Dáil debates

Thursday, 23 January 2014

ESB (Electronic Communications Networks) Bill 2013: Second Stage (Resumed)

 

1:10 pm

Photo of Michelle MulherinMichelle Mulherin (Mayo, Fine Gael) | Oireachtas source

With Ireland's digital economy growing at 16% per year, it is vital that we vigorously pursue the implementation of the national broadband plan to deliver high-speed broadband throughout our entire country otherwise rural areas, in particular, will not be able to compete for investment in jobs in this mushrooming sector and people and families in rural areas will not be able to enjoy the benefits this 21st century technology can bring to our daily lives for education, commerce and leisure purposes.

I welcome the Minister's multifaceted approach, challenging and encouraging, first and foremost, commercial broadband service providers to invest private moneys in broadband infrastructure development, with State intervention only as a last resort in the non-commercially attractive rural areas, which is predominantly the case. Therefore, the thrust of this legislation, which provides expressly for ESB laying fibre-optic cable alongside power lines which crisscross our country, is a very practical step to provide the geographical reach of broadband to these rural areas, and I compliment the Minister on it.

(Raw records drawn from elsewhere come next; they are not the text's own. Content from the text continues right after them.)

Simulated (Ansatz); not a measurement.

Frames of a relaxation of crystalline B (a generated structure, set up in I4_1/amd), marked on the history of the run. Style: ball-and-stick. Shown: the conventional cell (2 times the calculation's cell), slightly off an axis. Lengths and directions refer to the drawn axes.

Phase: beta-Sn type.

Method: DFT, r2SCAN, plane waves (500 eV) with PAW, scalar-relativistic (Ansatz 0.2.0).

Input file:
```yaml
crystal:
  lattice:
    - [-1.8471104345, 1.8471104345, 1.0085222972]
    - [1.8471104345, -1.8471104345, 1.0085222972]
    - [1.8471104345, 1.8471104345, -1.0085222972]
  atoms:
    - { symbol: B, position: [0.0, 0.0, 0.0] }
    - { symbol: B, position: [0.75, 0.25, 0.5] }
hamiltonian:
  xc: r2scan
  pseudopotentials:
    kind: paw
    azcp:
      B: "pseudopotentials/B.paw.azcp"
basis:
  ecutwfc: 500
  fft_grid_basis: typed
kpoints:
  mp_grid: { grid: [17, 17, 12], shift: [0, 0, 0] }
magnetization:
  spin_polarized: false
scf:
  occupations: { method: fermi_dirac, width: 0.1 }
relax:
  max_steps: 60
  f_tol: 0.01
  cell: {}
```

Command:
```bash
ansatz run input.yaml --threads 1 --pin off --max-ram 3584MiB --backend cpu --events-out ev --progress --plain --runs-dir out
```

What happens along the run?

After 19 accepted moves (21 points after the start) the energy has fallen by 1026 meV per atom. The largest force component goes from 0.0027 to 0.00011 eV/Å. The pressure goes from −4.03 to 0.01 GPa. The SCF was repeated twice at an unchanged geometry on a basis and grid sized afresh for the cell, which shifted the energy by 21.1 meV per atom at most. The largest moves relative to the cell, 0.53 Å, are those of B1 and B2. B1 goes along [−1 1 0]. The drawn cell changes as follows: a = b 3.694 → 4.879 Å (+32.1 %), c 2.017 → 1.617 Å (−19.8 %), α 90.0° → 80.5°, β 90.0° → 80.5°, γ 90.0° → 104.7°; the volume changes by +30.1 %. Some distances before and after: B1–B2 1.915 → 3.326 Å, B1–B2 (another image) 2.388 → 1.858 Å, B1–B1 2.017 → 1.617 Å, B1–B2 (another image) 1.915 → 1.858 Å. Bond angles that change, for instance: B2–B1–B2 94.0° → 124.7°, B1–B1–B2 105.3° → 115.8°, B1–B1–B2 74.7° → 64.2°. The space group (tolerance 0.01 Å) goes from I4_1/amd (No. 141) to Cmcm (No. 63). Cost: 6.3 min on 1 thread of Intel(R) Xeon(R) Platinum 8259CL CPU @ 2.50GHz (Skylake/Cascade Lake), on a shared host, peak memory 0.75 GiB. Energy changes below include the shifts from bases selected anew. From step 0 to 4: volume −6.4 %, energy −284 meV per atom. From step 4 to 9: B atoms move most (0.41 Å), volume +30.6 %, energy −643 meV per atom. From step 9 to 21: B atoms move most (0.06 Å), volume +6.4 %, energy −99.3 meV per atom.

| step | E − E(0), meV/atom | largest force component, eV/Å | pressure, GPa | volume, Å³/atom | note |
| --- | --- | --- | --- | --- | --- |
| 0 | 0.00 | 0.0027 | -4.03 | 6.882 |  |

The recent announcement in my home county by Emerald Networks, a private company, that it intends to proceed with its plans to develop a high-speed and high-capacity, fibre-optic transatlantic cable called the "Emerald Express" between the United States and Ireland and, ultimately, on to the United Kingdom, and that it has confirmed its preferred landfall site as Killala, has generated a great deal of excitement, as the Minister can imagine. This is a project I have supported since it was mooted in 2011.

This is a massive opportunity for Mayo and for our country. It will facilitate the provision of state-of-the-art, high-speed broadband infrastructure and connectivity for Mayo and will open the county up to attract investment and to develop industry and jobs based on the information and communications technology sector, which has been identified as one of the main pillars for current and future growth in our economy and has proven to be so with job announcements nationally on a regular basis.

To operate and compete in the global village the world has become, communications infrastructure such as this is critical. While it is imperative at this point that the company sets out its plan for the route of the fibre-optic cable when it hits land and how the communities it will pass through will be affected and benefit, it is equally imperative that the Minister's Department, in conjunction with the county council, the Department of Jobs, Enterprise and Innovation, under the auspices of the Action Plan for Jobs, together with private broadband service providers such as Eircom, BT, Vodafone, O2 and others, put in place plans to maximise the benefit to as much of the county as possible and in particular towns such as Killala, Ballina and Crossmolina, which immediately adjoin the landfall site, and Belmullet where it was originally thought the cable might land. We already have fibre-optic cable in the ground in parts of the county, which was laid along much of the gas pipeline and we have metropolitan area networks in towns such as Ballina and Kiltimagh, which can be connected to the transatlantic fibre-optic cable.

I note the Government has recently obtained the consent of the EU Commission for the use of existing publicly-funded, fibre-optic cable for such a project. These are exciting possibilities especially in the old Asahi brownfield site in Killala in the realm of cloud computing and data centres where it is also proposed to develop also a biomass - combined heat and power - power plant.

In a nutshell, in light of the announcement by Emerald Networks that it would develop this transatlantic cable, I ask that we immediately examine where this cable will go once it hits land, how the benefit can be maximised for the towns surrounding it - Killala, Ballina, Crossmolina and further afield - how it can be part of a solution to improve connectivity for the county and part of the realisation of the Minister's plan, namely, that there would be high-speed broadband connectivity and infrastructure throughout the country under the national broadband plan. I ask that the Minister work with Mayo County Council and the Minister, Deputy Richard Bruton, under the Action Plan for Jobs, and commercial broadband service providers to map out how we might achieve this connectivity and use some of the existing fibre, which can complement what is provided in this legislation, which would see the ESB putting in place fibre-optic cable along distribution power lines. This is part of that formula and it is something to which we need to address our minds for the maximum benefit for County Mayo and for the country.